Important Note: The definitive source for Lustre documentation is the Lustre Operations Manual available at https://wiki.hpdd.intel.com/display/PUB/Documentation. These documents are copied from internal SSEC working documentation that may be useful for some, but be we provide no guarantee of accuraccy, correctness, or safety. Use at your own risk. |
Notes on how to perform a Lustre upgrade for zfs based Lustre filesystems
This details the process for a point release upgrade of Lustre on ZFS. For example, from Lustre 2.3 to 2.4 or from 2.4.0 to 2.4.2 type of upgrade.
These steps must be executed on the MDS and OSSs.
Use lshowmount -l on the MDS to see where Lustre FS is mounted and unmount the volume from the found clients.
After clients are unmounted, unmount the MDS followed by the OSSs.
service lustre stop service lnet stop
The first step in this process is to uninstall the Lustre module from the system. This is done so that the new Lustre module can be built cleanly against the kernel that you will be using.
yum remove lustre lustre-dkms
An existing Lustre file system in a ZFS pool is untouched by this process. When the new Lustre is installed and the pool is mounted, it will automatically be upgraded to the new version of Lustre.

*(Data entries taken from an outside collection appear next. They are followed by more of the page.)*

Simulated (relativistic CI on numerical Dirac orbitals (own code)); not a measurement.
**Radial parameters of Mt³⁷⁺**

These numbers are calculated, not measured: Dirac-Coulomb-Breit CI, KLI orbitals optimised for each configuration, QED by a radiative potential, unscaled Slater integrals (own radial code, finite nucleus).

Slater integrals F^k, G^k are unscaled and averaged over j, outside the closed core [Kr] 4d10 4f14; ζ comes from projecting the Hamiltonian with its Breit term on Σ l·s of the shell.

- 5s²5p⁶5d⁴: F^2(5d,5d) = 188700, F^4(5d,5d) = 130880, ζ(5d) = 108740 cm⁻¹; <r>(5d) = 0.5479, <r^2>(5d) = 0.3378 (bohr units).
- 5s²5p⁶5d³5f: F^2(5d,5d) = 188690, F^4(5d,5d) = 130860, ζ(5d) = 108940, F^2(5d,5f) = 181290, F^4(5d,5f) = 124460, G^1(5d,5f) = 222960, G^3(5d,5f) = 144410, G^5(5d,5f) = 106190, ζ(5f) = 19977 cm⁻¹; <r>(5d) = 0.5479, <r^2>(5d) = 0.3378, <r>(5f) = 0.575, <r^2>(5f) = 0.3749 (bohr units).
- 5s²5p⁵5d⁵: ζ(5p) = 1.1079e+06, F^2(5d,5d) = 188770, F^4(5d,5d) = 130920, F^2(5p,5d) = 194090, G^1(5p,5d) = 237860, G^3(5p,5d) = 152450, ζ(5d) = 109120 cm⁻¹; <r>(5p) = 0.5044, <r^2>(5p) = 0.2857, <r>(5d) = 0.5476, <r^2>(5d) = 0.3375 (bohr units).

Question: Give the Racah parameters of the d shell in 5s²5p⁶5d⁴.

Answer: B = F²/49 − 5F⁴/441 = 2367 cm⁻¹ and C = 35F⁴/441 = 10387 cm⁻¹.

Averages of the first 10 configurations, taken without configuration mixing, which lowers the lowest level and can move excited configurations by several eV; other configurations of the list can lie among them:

At this point, verify that the horrible Lustre weak-updates are gone from the system. If they are not, you will probably need to delete them to prevent conflicts when the new Lustre module is built.
ls -l /lib/modules/*/weak-updates
Lustre updates usually bring in new kernel support. We should use this opportunity to upgrade the kernel on Lustre servers for performance improvements, bug fixes, security fixes.
yum update kernel-VERSION kernel-devel-VERSION kernel-firmware-VERSION
You do not want the latest kernel from the Centos repo, but instead you want the latest kernel supported by the version of Lustre you install. You will need to spell out the exact rpm names for the above updates for the correct VERSION.
FOR EXAMPLE: yum install kernel*-2.6.32-358.23.2.el6.x86_64
Now, ensure that the new kernel is selected in /etc/grub.conf and reboot.
After we're booted into the new kernel, you can update ZFS.
yum update zfs
That should take care of all of the dependencies from the ZFS repo.
At this point, we should be ready to build the Lustre module on the new kernel.
yum install lustre lustre-dkms
This step takes awhile, so let it chug away.
THIS STEP IS IMPORTANT!!! DUE TO DKMS STUPIDITY WE HAVE TO EXECUTE THE FOLLOWING COMMANDS:
dkms remove --all spl dkms remove --all zfs dkms install --force spl dkms install --force zfs Reboot
That is the only way to get the modules to load correctly as of 6/16/2014. Otherwise, the zpool import will not detect the filesystems.
Ensure that the appropriate configuration files are still there:
/etc/zfs/vdev_id.conf
/etc/ldev.conf
/etc/modprobe.d/lustre.conf
If they are, ensure that the ib0 network connection is up.
Start Lustre on the MDS first, followed by the OSSs.
service lnet start service lustre start
The filesystem should go through recovery. Test remounting on a single client. Monitor the /var/log/messages on MDS/OSS for errors.